Blue Remembered Hills

Dennis Potter
New Rep Theatre
New Diorama Theatre

Rehearsal photograph
Rehearsal photograph

It is 1943, the middle of the Second World War, and, in the middle of the English countryside in the Forest of Dean, a group of young children are playing.

They have that mixture of uncoordinated gawkiness and vitality that makes kids of school age but not yet into puberty seem so innocently endearing, despite the violence and cruelties they perpetrate. They are a generation allowed to run free, not reared in motor cars and in front of televisions sets by parents fearing paedophiles and traffic accidents, but perhaps not so different from children of today.

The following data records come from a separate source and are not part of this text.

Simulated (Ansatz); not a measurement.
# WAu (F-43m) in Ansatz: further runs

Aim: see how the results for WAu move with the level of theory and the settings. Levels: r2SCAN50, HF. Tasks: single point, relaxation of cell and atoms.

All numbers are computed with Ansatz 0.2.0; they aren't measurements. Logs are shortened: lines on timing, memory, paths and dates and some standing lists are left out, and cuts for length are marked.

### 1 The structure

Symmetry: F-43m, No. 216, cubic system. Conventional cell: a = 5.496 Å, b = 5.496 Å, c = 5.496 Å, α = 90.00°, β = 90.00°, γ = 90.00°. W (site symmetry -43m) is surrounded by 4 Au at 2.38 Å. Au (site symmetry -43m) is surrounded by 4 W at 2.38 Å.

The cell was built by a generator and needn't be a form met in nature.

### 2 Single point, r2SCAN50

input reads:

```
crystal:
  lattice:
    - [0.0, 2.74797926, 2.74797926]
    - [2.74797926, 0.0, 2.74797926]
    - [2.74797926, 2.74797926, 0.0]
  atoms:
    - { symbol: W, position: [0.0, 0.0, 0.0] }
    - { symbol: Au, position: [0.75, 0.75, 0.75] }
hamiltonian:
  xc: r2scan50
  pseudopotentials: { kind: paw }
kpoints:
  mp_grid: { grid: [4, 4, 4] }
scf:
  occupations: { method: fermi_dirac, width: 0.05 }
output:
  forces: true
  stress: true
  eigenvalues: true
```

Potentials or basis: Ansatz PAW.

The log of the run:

Their games mirror the adult world. First there is little Willie, in holed pullover and dirty shirt, a bandage around his arm, who’s playing at soldiers, then changes his mind and decides to be an airman, zooming around arms outstretched. He’s joined by sharpshooter Peter, with scratched and muddy face. But the thing that marks this play (and it was a surprise to audiences when Potter first wrote this for television in 1979) is that, despite the short trousers and authentic behaviour, these characters are played by grown-ups.

The setting presents a climbing frame in front of Paul Wallis’s backdrop of a country scene that looks like a photograph that has been torn and pieced together gain. You could take this to be a metaphor for a fragmented memory being reconstructed or for the times, an English countryside that had been torn by the problems of the poverty-stricken thirties or now the pressures of war. The wooden frame can become trees to climb on or provide the shelter of a barn.

Glenn Lloyd and Gary Roe, who play Willie and Peter, establish themselves immediately as seven- or eight-year olds. The pleasure of the play and of this production comes partly from just watching actors become something they clearly are not. That is one of the joys of theatre and director Graham Hubbard draws performances from his actors that capture the physicality of childhood yet place these children at a slight remove.

We observe their cruelties without getting caught up in them and watch with a detachment: not so much involvement as personal recollection. There is a moment when both boys collapse into a hysterical giggle and then simultaneously release a sigh that is suddenly very moving. This is a case of playing reality and a construct at the same time. For those who look for symbols, whilst the sound of an air-raid siren threatens this English Eden, the eating of a fought-over apple can be seen to mark the end of innocence.

When Paul Harnett’s stuttering Raymond, with cowboy hat and pistol holster, and Mathew Foster’s John come to join them, the boys don’t have to do so much to establish their youthfulness and quickly establish their characters before things move to a couple of girls, bossy Angela (Nellie McQuinn) and Rose McPhilemy’s Audrey playing families.

Audrey is rebellious against the authority of Angela, who is playing Mother because it is she who owns the doll. Both take it out the awkward Donald (Christopher York). They call him Donald Duck and he is the insecure lad picked upon by all the other children, forced to be a loner and adding extra pathos to the story’s final drama.

For about an hour, this cast play out Potter’s picture of childhood and its flawed innocence. Only at the very end, when they remove their blue jerseys and pullovers and lay off their characters and speak AE Houseman’s lines that Potter himself delivered in the original television version (and from which he took his title) did they not carry me with them, perhaps because this doesn’t quite match their personal memory of childhood:

From yon far country blows:
What are those blue remembered hills,
What spires, what farms are those?
That is the land of lost content,
I see it shining plain,
The happy highways where I went
And cannot come again.

It does, however, exactly contain what this play is about in its comment on the way most of us remember childhood and the guilts that linger from it.